To manage tabular data files and leverage their content in a given downstream task, practitioners often design and execute complex transformation pipelines to prepare them. The complexity of such pipelines stems from different factors, including the nature of the preparation tasks, often exploratory or ad-hoc to specific datasets; the large repertory of tools, algorithms, and frameworks that practitioners need to master; and the volume, variety, and velocity of the files to be prepared. Metadata plays a fundamental role in reducing this complexity: characterizing a file assists end users in the design of data preprocessing pipelines, and furthermore paves the way for suggestion, automation, and optimization of data preparation tasks.
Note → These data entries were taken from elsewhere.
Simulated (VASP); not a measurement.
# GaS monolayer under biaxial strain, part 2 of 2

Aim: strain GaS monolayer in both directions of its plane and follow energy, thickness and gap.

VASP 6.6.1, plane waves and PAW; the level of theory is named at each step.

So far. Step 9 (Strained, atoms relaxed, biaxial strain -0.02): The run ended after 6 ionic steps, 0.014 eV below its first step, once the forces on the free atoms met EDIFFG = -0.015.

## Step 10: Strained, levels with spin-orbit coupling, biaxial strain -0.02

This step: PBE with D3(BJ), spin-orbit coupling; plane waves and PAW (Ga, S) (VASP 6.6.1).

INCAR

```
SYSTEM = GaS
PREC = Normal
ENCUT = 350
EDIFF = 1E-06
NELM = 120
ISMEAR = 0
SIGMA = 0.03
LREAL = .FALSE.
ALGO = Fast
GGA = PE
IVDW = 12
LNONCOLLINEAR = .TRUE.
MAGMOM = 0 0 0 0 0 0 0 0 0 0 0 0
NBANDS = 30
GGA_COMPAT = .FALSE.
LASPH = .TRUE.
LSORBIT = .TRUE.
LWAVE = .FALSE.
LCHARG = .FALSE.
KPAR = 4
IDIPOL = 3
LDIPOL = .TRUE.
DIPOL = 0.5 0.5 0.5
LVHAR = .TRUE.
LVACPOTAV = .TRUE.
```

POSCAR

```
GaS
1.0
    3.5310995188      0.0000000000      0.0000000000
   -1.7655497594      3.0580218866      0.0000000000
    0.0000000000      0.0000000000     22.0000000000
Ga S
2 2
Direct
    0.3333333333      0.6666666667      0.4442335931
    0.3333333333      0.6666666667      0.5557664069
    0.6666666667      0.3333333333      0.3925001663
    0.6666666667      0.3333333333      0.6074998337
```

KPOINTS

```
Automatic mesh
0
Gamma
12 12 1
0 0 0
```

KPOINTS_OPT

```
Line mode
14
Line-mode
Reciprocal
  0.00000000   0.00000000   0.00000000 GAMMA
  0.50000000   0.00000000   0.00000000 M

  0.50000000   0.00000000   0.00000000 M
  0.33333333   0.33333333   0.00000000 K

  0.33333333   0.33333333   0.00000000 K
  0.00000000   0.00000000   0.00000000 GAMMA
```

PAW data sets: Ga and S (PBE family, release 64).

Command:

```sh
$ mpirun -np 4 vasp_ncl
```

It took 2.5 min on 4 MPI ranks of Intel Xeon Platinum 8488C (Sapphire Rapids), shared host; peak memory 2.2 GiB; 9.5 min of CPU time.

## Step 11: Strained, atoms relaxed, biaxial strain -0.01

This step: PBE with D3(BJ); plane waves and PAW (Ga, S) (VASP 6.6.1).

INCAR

Previous research in the areas of data profiling, data integration, and data cleaning, has focused on extracting and characterizing metadata regarding the content of tabular data files, i.e., about the records and attributes of tables. Content metadata are useful for the latter stages of a preprocessing pipeline, e.g., error correction, duplicate detection, or value normalization, but they require a properly formed tabular input. Therefore, these metadata are not relevant for the early stages of a preparation pipeline, i.e., to correctly parse tables out of files. In this dissertation, we turn our focus to what we call the structure of a tabular data file, i.e., the set of characters within a file that do not represent data values but are required to parse and understand the content of the file. We provide three different approaches to represent file structure, an explicit representation based on context-free grammars; an implicit representation based on file-wise similarity; and a learned representation based on machine learning.
In our first contribution, we use the grammar-based representation to characterize a set of over 3000 real-world CSV files and identify multiple structural issues that let files deviate from the CSV standard, e.g., by having inconsistent delimiters or containing multiple tables. We leverage our learnings about real-world files and propose Pollock, a benchmark to test how well systems parse CSV files that have a non-standard structure, without any previous preparation. We report on our experiments on using Pollock to evaluate the performance of 16 real-world data management systems.
Following, we characterize the structure of files implicitly, by defining a measure of structural similarity for file pairs. We design a novel algorithm to compute this measure, which is based on a graph representation of the files' content. We leverage this algorithm and propose Mondrian, a graphical system to assist users in identifying layout templates in a dataset, classes of files that have the same structure, and therefore can be prepared by applying the same preparation pipeline.
Finally, we introduce MaGRiTTE, a novel architecture that uses self-supervised learning to automatically learn structural representations of files in the form of vectorial embeddings at three different levels: cell level, row level, and file level. We experiment with the application of structural embeddings for several tasks, namely dialect detection, row classification, and data preparation efforts estimation.
Our experimental results show that structural metadata, either identified explicitly on parsing grammars, derived implicitly as file-wise similarity, or learned with the help of machine learning architectures, is fundamental to automate several tasks, to scale up preparation to large quantities of files, and to provide repeatable preparation pipelines.